Armenia Marks Genocide Anniversary

Tens of thousands of people silently marched in Yerevan on Tuesday in an annual
remembrance of some 1.5 million victims of the Armenian genocide in Ottoman
Turkey.


The day marked the 92nd anniversary of the start of the 1915-1918 mass killings
and deportations that affected virtually the entire Armenian population of the
crumbling Ottoman Empire. Nearly two dozen countries, among them France, Canada
and Russia, have recognized the massacres as the first genocide of the 20th
century.

As always, the official commemoration of the anniversary began with a prayer
service at the genocide memorial on Yerevan’s Tsitsernakabert Hill that was led
by the head of the Armenian Apostolic Church, Garegin II, and attended by
President Robert Kocharian and other top government officials.

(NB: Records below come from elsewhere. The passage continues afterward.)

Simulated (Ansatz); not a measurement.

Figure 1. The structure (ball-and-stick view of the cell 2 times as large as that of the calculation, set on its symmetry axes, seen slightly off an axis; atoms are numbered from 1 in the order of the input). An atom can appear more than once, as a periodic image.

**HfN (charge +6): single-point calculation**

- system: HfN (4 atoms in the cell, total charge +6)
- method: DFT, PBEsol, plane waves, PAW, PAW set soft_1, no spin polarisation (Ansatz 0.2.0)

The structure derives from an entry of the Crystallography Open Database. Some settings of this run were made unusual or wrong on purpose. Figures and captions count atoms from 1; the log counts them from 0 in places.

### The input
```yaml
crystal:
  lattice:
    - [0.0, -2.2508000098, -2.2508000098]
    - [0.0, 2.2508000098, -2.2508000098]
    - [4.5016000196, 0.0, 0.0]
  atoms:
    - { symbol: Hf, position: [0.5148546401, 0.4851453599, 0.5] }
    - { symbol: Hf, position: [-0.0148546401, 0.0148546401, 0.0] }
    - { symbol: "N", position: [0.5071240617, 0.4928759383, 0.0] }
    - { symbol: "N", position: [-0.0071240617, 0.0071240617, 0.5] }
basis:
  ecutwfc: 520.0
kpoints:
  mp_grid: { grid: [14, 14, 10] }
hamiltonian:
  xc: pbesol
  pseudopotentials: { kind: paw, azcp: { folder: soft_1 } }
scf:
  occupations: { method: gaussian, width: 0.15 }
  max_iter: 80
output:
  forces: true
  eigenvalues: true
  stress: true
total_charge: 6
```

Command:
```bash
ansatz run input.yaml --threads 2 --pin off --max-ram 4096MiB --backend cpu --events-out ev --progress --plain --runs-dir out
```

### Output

Ordinary Armenians laid flowers around the memorial’s eternal fire throughout
the day. The stream of people walking to the memorial was thinner than usual due
to heavy snow which is highly unusual for this time of the year in Armenia.
Mourners were again joined by representatives of foreign diplomatic missions in
Yerevan.

In a written address to the nation, Kocharian evoked the increasingly successful
Armenian campaign for international recognition of the genocide. “The
international community has realized that genocide is a crime directed against
not only a particular people but the entire humanity,” he said. “Denial and
cover-up of that crime is no less dangerous than its preparation and
perpetration.”

“A strong, democratic and prosperous Armenia must be the Armenian people’s
response to the masterminds, perpetrators and deniers of the Armenian Genocide,”
added Kocharian.

In a separate statement, Prime Minister Serzh Sarkisian said genocide
recognition will remain on the Armenian government’s foreign policy agenda. “We
remember our past, but Armenia is moving forward, seeking to establish normal
relations with all of its neighbors,” he said, effectively reaffirming Yerevan’s
support for an unconditional normalization of Turkish-Armenian ties.

The Turkish government, which vehemently denies that the 1915 mass killings
constituted a genocide, says the establishment of bilateral diplomatic relations
and the opening of the Turkish-Armenian border is contingent on a halt to the
genocide recognition drive.

In his statement, Sarkisian voiced solidarity with dissident Turkish
intellectuals recognizing the genocide. He also urged Armenians to use the
occasion for again paying tribute to the assassinated Turkish-Armenian editor
Hrant Dink who also challenged the official Turkish version of the bloody
events.

Leaders of Armenia’s main political parties also visited the genocide memorial.
“A state can not live by denying its past,” said Hrant Markarian of the
governing Armenian Revolutionary Federation (Dashnaktsutyun). “Turkey must
recognize the Armenian genocide as soon as possible for the sake of Turkey’s
future.”

“For us, genocide recognition is, first of all, a matter of dignity and
historical truth and also a matter of Armenia’s national security,” Markarian
told RFE/RL.

Dashnaktsutyun branches in the worldwide Armenian Diaspora have for decades been
lobbying the parliaments and governments of Western states to officially
recognize the Armenian massacres as genocide. The nationalist party controls one
of the two main Armenian lobbying groups in the United States that look set to
push a genocide resolution through the U.S. House of Representatives this year.

While praising Armenian efforts at genocide recognition, Raffi Hovannisian, a
U.S.-born opposition leader, sounded a note of caution. “I believe that we must
not excessively concentrate on or be very buoyed this spate of recognitions
because the Armenian genocide and the loss of our people’s homeland is a fact
affirmed by many historians,” he said.